Inclusive climate action conference underway in Accra
A four-day inclusive climate action conference to establish practical ways to address waste management issues in C40 cities is underway in Accra.
The C40 cities is a global network of mayors of nearly 100 cities who are taking urgent action to confront climate crisis in their respective cities to create a future where everyone can thrive.
The cities are Abidjan, Accra, Addis Ababa, Ahmedabad, Amman, Hong Kong, Athens, Bangkok and Barcelona.
Others are Bengaluru, Berlin, Bogotá, Boston, Cape Town, Chengdu, Chennai, Chicago, Ciudad de México and Curitiba.
The rest include Dakar, Dalian, Dar es Salaam, Guangzhou, Hangzhou, Houston, Istanbul, Johannesburg, Karachi, Kolkata and Lagos.
The conference which began yesterday, will also deliberate on issues of waste management and how informal waste actors such as waste pickers and scavengers can actively participate in city waste policies and processes.
It is being attended by researchers and officials of the AMA, the cities of Rio de Janeiro and Lagos in Brazil and Nigeria, respectively.

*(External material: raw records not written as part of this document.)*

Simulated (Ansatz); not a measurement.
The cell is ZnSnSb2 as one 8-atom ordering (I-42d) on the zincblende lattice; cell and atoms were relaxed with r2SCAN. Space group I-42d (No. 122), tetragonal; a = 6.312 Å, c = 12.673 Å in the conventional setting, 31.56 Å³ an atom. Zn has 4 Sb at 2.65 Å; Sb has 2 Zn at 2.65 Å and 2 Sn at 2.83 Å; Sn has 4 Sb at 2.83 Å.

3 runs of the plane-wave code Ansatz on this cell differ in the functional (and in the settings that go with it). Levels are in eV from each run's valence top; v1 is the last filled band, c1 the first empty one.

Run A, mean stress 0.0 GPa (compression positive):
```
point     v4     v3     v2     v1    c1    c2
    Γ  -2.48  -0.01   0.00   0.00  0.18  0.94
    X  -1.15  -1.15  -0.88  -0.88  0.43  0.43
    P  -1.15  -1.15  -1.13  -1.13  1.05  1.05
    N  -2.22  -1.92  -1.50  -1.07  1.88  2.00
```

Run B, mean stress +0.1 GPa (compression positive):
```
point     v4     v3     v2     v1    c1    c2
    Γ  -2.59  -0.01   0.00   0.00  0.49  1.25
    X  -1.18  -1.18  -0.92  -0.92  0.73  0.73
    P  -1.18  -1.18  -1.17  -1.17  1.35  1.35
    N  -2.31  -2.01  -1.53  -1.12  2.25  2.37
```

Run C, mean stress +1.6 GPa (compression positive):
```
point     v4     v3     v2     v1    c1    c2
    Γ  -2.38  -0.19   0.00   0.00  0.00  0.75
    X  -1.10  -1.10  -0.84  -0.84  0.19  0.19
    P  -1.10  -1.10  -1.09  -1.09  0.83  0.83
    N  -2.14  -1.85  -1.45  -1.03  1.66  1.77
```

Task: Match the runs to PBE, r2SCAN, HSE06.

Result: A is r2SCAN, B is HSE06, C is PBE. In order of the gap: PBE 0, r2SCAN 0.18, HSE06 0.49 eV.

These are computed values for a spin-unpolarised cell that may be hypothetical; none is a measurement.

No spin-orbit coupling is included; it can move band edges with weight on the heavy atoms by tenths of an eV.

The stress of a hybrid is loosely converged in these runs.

Also present were officials from the International Organisation for Migration (IOM), the Federation of Canadian Municipalities (FCAM), the Deutsche Gesellschaft für Internationale Zusammenarbeit (GIZ), and the People’s Dialogue on Human Settlements and Footprints, all non-governmental organisations.
The Chief Executive Officer of the Accra Metropolitan Assembly, Elizabeth Sackey, said informal waste sector workers were agents of waste management optimisation.
"With the steady rise in urbanisation in our cities comes the reality of population increase and increase in migration, increase in resource consumption, increase in informal labour and informal housing trends and so on," she said.
She mentioned some of the achievements the city of Accra had gained since joining the inclusive climate action programme.
"We have had capacity-building sessions which brought together informal waste sector leaders and members of the Ghana Trades Union Confederation (TUC).
“We also held an inter-agency roundtable which helped build a regional consensus on how to advance the development of a regional informal sector policy and formed key partnerships for collaboration," she added.
The panellists discussed the relationship between city governments and informal sector waste workers, particularly the youth, women and migrants who they said were often disproportionately represented and disadvantaged in the informal economy.
They also deliberated on how cities could deliver inclusive systems and contribute to just transition, particularly, for those groups.
The discussants further recommended that informal waste actors needed to be included in all forms of deliberations and decision-making processes.
They also suggested that an insurance policy should be designed for them to increase output, and the collection of workers data to serve as identification.